Conspiracy Theorists Will Love Arena Stage’s ‘Change Agent’
Arena Stage’s newly commissioned power play, CHANGE AGENT, takes a popular conspiracy theory and asks audiences to imagine how one “hidden” figure’s relationship with a President could have changed the course of history.
Mary Pinchot Meyer was an artist and DC socialite, a known hallucinogenic user, ex-wife of a CIA operative, and mistress to JFK. In the play, she also knew Kennedy as a child, remained friends with him and Jackie, and introduced Jack to powerful government notables before his Presidency — though none of this appears true.
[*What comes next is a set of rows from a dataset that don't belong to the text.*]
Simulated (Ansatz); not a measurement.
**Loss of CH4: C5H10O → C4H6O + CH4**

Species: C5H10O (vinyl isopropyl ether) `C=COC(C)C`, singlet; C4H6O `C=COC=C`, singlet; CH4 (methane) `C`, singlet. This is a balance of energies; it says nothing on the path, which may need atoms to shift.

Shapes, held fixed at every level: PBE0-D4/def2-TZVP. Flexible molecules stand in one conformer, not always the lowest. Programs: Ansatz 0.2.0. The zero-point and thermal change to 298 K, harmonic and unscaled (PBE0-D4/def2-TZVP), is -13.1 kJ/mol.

Regardless, what does seem to be realistic is that Meyer was a liberally-minded activist that probably knew too much due to her CIA affiliations (her ex-husband was Cord Meyer) and had the occasion to influence the sitting President about national and foreign policies during pillow-talk. And if that’s true, it doesn’t take much imagination to see how she could have also been viewed by operatives as a loose cannon who knew too much after JFK’s assassination.
Tony Award-nominated playwright and director Craig Lucas (An American in Paris, The Light in the Piazza) takes advantage of the public’s craving for conspiracy to make audiences ponder how insiders like Meyer could have shaped the major decisions of the 60s. And then he goes a step farther to ask audiences to consider how these power plays affect the state of the nation today.
“The 1960s were similar to today — social and racial reckonings for a society on the cusp of real change,” says Artistic Director Molly Smith. “This story takes a different look at some of the major players of that time and the controversies that surrounded them. Washingtonians will love it because it embodies the heart of this city — the intrigue, the mind games, the high stakes. This is not a docudrama; it’s a journey through the soul and minds of extraordinary people wrestling with giant ideas.”
The cast of Change Agent — all making their Arena Stage debuts — includes Andrea Abello (Soho Rep’s Passage), Regan Linton (Oregon Shakespeare Festival’s Much Ado About Nothing), Jeffrey Omura (The Public Theatre’s Hamlet), Kathryn Tkel (Theatre J’s The Wanderers) and Luis Vega (Second Stage Theater’s The Underlying Chris).
CHANGE AGENT is a work of fiction, but it is provocative. And while there are holes in the story and the timing could use a bit of tightening, the play — which uses just five characters to underscore the heft of DC’s intimate connections — is full of juicy what-ifs.
CHANGE AGENT is currently on world premiere in the Arlene and Robert Kogod Cradle at Arena Stage. It runs January 21 through March 6, 2022.